Trimpots (R9, R14, R22)
Three 50 k cermet trimpots, 6 mm body, square-pin pattern. They only fit one way around. Set each to roughly mid-position before soldering. See §06 — the trimmers usually do not need to be touched, but they are there for the rare outlier transistor.
Transistors
Q1, Q2, Q3 = PF5102 (or J201 / 2N5457 — see BOM notes). All TO-92, D-S-G pinout. Match the flat side of the package to the silkscreen flat. Sockets are optional but useful if you plan to experiment with different JFETs. The docx mentions: per the original build experience, every PF5102 tested fell inside the working range without ever needing the trim — but the trimmers are there in case you draw an outlier.
Ceramic capacitor
C5 (100 pF, ceramic disc or silver mica). No polarity, push fully home, solder, clip leads.
Film capacitors
Box film capacitors next: C1 (10 n), C2/C4/C6/C8/C13 (5× 100 n), C11/C12 (1 n), C14 (47 n), C15 (22 n). No polarity. Push each one fully against the board so it does not stand proud — these are often the tallest non-electrolytic parts on the front side.
Electrolytic capacitors
C3, C7, C9 (3× 1 µF) and C10 (100 µF). Polarity matters — long leg = positive. Match against the + symbol on the silkscreen and the stripe on the can. Install C10 last among the electros if it stands tallest.
Inspect the front side
Before flipping the board to fit the pots, inspect every solder joint under good light. Check resistor values one more time, electrolytic and diode polarities, and look for cold joints, bridges and any flux residue you want to clean.
Pots and SW1 (back side)
Flip the PCB. Cover the back of each pot body with a small piece of insulation tape or kapton — this prevents any of the freshly-soldered pin tips on the front side from shorting against the metal pot body. Snip off the locating brackets on top of the pot housings if your enclosure does not have the matching alignment slots. Insert all three pots and SW1, push them firmly against the board so they seat fully, then solder.
Off-board wiring
IN, GND and OUT pads sit at the corners — wire to the input jack, output jack and the +9 V / GND of your power source. See §07 for the standard pedal wiring layout.

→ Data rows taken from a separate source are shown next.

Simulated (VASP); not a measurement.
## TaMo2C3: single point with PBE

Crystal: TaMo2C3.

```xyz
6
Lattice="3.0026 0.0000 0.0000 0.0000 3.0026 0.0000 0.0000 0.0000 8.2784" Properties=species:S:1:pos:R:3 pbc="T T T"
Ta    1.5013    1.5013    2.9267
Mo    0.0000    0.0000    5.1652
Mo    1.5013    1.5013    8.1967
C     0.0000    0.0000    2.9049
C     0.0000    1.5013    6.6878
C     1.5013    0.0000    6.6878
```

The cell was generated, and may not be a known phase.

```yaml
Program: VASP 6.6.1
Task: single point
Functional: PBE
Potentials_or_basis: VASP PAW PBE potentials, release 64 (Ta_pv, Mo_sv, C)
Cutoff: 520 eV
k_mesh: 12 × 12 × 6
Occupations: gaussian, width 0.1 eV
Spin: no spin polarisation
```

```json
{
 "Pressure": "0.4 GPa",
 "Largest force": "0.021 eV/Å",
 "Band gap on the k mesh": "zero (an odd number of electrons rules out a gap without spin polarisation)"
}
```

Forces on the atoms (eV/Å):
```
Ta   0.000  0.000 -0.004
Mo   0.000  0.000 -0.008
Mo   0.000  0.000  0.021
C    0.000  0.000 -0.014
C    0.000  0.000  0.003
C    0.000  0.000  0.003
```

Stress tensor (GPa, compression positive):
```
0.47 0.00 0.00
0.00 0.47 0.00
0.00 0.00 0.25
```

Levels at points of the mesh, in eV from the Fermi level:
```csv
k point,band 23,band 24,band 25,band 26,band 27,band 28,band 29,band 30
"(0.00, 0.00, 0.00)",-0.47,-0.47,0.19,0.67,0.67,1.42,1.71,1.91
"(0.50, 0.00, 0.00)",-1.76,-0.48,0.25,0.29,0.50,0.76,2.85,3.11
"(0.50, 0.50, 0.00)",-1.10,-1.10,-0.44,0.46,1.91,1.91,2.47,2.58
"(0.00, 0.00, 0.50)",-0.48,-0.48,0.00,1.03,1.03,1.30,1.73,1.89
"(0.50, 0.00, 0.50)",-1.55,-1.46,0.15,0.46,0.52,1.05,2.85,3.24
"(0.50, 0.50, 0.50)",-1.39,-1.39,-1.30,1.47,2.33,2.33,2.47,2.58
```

Back side after fitting the pots and SW1 — cover the pot backs with tape before soldering to avoid shorts
Biasing & Setup
Each JFET stage's drain bias is set by the 20 k fixed + 50 k trimpot network feeding the +9 V rail. The drain idle voltage is what the trimmer adjusts — the goal is to land each drain somewhere around the middle of the available headroom so the stage has symmetric room to swing in both directions before clipping into the rails. PF5102, J201 and 2N5457 vary considerably in IDSS and pinch-off, so per-device bias adjustment can be useful for outliers.
Adjusting if needed
If a stage misbehaves: power the pedal up, leave the input disconnected, and measure the drain voltage of the misbehaving JFET to ground with a DMM. Aim for a drain voltage around 4–5 V with a 9 V supply — that gives the stage roughly equal swing room above and below the bias point. Turn the corresponding trimmer slowly to reach that range. Once all three stages sit in the 4–5 V drain range, reconnect the input and listen — the pedal should now be working normally.
JFET drain pin reference
| JFET stage | Trimmer | Drain probe point | Target idle VD |
|---|---|---|---|
| Q1 (input stage) | R14 | Q1 drain pad / top side of R3 | ≈ 4–5 V |
| Q2 (mid stage) | R9 | Q2 drain pad / top side of R8 | ≈ 4–5 V |
| Q3 (output stage) | R22 | Q3 drain pad / top side of R13 | ≈ 4–5 V |
Experimentation
Once it's working, the trimmers also become a tone-shaping tool. Pulling each stage's drain up toward the rail changes the symmetry of how the next inter-stage diode (D1/D2/D3) clips it — in some cases noticeably alters the harmonic content of the pedal. Try moving R9 (the middle stage) most aggressively if you're after voicing changes; Q2 sits between two clipping diodes and has the most influence on overall character.
Wiring
The Devil uses standard true-bypass pedal wiring. Three connections come off the PCB at the IN, GND and OUT corner pads:
| PCB pad | Wire to |
|---|---|
| IN | Tip (signal) lug of the input jack — through the 3PDT footswitch in a true-bypass arrangement, if used |
| OUT | Output side of the 3PDT switch (or directly to output jack tip if using a buffered/always-on layout) |
| GND | Sleeve of both jacks (typically through the input jack's sleeve, which carries chassis ground). Also tie to the negative side of the DC jack |
| +9V | Centre-negative DC jack tip — the standard Boss-style polarity. D4 protects against reverse polarity |
Suggested enclosure layout
1590B fits comfortably with three 16 mm pots and a small SPDT toggle, plus the footswitch and a status LED. Top row: GAIN — MID — LEVEL. SW1 toggle goes to the left or below the LED depending on enclosure. Top jacks (input on the right, output on the left when looking at the back of a top-mount-jack enclosure, mirroring the signal flow inside). See the prototype photo at the top of §01 for one workable layout.